Wednesday, October 3, 2007

NAACP Response to the Vance-Aycock Dinner Issue

By Rev. William J. Barber, President State Conference NAACP


Durham, October 2, 2007


The violent overthrow of the bi-racial government of Wilmington in 1898 was a social and economic catastrophe for the State of North Carolina, and indeed for the African Americans throughout the country. Charles B. Aycock's role in this illegal terrorist attack can not be denied. This ugly history must be confronted, and the pain it has caused must be healed.


But the discussion is broader than what we do and say about a dinner. It is broader than whether to change the Democratic Party Vance-Aycock Dinner's name. Of course it should be changed. But far beyond that, Republicans and Democrats must come together to implement changes in public policy to repair and redress the catastrophe of Wilmington, 1898.


Symbolic sorrow is not enough. Democrats must do more than change the name of a dinner. Republicans must do more than criticize the name of a Democratic function when they are still unwilling to join with our broad People’s Coalition to pass public policy legislation to deal with racial injustices of the past and present.


In a real sense what we all must do, if we are serious about answering the ugliness and the dispossession of the Wilmington violence, is to stop dinner table discussions and start implementing the recommendations of the State Commission Report, deal with the issue of reparations, and fully the Fourteen Points of The Historic Thousands on Jones Street People's Agenda. We must ensure that every county in southeast NC is covered under the Voting Rights Act. We must fight resegregation in our public schools. We must seriously address the continuing legacy of minority contract disparity and economic injustice which yet plague our public life. We must stand against attempts by our courts to take back majority/minority legislative districts.

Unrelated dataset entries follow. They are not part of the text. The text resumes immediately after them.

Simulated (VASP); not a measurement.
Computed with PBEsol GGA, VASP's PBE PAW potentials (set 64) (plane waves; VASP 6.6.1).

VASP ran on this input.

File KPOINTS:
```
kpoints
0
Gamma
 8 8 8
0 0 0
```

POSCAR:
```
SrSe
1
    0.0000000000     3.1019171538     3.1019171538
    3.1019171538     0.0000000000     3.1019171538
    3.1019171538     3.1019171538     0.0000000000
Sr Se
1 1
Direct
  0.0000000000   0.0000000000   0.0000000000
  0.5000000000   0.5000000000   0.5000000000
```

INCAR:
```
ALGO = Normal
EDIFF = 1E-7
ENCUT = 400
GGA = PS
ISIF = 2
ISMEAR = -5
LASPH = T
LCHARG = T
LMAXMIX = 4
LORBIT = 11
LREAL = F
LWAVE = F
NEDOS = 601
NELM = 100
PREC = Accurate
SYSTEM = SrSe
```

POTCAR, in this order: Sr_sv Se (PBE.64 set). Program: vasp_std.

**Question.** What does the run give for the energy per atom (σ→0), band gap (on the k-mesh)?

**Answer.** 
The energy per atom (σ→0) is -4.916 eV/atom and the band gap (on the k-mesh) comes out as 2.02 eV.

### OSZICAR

This was the NAACP's position while the legislature was talking about apologizing for slavery. It is our position now. And it will be our position at the NAACP National Symposium on the Wilmington Riots at our State Convention on Friday at the Riverside Hilton Hotel in Wilmington at 2 p.m. on October 12, 2007.


Symbolism at the dinner table is not enough when it comes to righting wrong and turning the page on historic injustice. In fact, too much symbolism becomes disgusting and upsetting to those truly interested in change. We must have real public policy change to fill the void and to overcome the disorder caused by the Wilmington Riots. Anything less leaves us hungry for justice. It leaves our democracy craving for equality. It leaves our society starved for true reconciliation.